The Pain and the Poetry of PythonAug 31, 2023
The ecosystem of tools for packaging, testing, distributing, and testing Python projects is overwhelming, especially if you’re coming to Python from other languages.
In this post, we’ll survey the evolution of Python tooling from its inception in 1991 through the present day, touching on significant milestones. We’ll explain each tool’s benefits, the problems it addresses, and any configuration files you’ll find associated with it in Python projects.
After reading this post, you’ll have a richer understanding of the many setup, testing, and packaging patterns you’re likely to find in open-source Python projects and be better equipped to work with them. You’ll see how to migrate your project to a modern dependency management and packaging tool such as Poetry.
We’ll explain why we are converting the Pinecone Python client to Poetry, the new contributor-facing guides we’ve added to ease this migration, and how this makes the project easier to develop locally and even within Jupyter Notebooks and alongside popular libraries such as LangChain.
Along the way, we’ll take an unflinching look at some of the pain involved in developing Python projects to set the stage for understanding how the latest tooling can make developers’ lives easier.
Abandon all hope ye who enter dependency hell
Guido van Rossum released Python on February 20, 1991. At the time of this writing, that was 32 years ago. To understand why today’s preferred tools work the way they do, we must first look backward to understand the evolution of Python.
If you’ve ever worked with Python, you’re probably familiar with the following tools, patterns, digital duct tape, and the headaches that come with a scattered landscape of options.
Most readers familiar with Python have probably run pip install -r requirements.txt to tell the pip package manager binary to read a requirements text file, which lists the dependencies (external libraries) required by a given Python script.
pip install is probably the most common and straightforward way to get up and running with a given Python program. Now, consider why this typical pattern is fraught with complexity and suffering.

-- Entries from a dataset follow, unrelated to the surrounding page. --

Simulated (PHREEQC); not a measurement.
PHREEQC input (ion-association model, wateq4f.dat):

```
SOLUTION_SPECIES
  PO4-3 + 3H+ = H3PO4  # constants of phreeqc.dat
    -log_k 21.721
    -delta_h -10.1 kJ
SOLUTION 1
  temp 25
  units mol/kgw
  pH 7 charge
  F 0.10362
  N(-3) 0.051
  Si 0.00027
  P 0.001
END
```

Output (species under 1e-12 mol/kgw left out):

Until macOS Catalina (10.15), released in 2019, Python 2 was pre-installed on your OSX machine, requiring developers who needed Python 3 to install it separately. Folks in a hurry could accidentally execute commands against python instead of python3, leading to errors.
The two versions also had dependency conflicts because each maintained a separate site-packages, the directory where Python installs packages, leading to potential duplicate packages and version incompatibility on the same system.
The shebang lines at the top of Python scripts that signal which interpreter were equally confusing. #!/usr/bin/env python defaulted to Python 2, which could be problematic for code intended to be run by Python 3.
This confusion spread to the use of pip itself. You might have meant to pip3 install a given requirements.txt file because pip3 is not the same binary as pip. If you have Python 2 and Python 3 installed on your system, pip and pip3 will install packages in different locations to avoid conflicts.
However, if you only have Python 3 installed, pip might be an alias for pip3; in that case, they would install packages in the same location.
Plenty of shims, patches, and bandaids emerged to help address this pain. The python-is-python3 package explains: “This is a convenience package which ships a symlink to point the /usr/bin/python interpreter at the current default python3. It may improve compatibility with other modern systems, whilst breaking some obsolete or 3rd-party software.“
Pyenv is a tool for managing multiple versions of Python on a single machine, so you can quickly toggle between versions (which might be necessary to fix a bug in library A and then continue developing your project B - both of which use incompatible Python versions).
Pyenv is very convenient if you regularly need to toggle between Python versions, yet it adds complexity and may not play nicely with external scripts and tools that just want to call python.
Don’t forget that you need to modify your shell configuration to get pyenv to work correctly - and remember to do so across every machine you work on. It can also automatically read .python-version files if you include them in your project, which is a nice technical solution. But there’s also the human element; not everyone on your team may want to run Pyenv.
Patterns for Python projects
We’ve surveyed some of the gotchas in managing different versions of Python on a single machine. Let’s now take a step back and consider the evolution of tooling from the open-source Python project maintainer’s perspective.
At Pinecone, I’m fortunate to work with highly experienced developers. We're hiring if you’re looking to join a team with extensive engineering talent.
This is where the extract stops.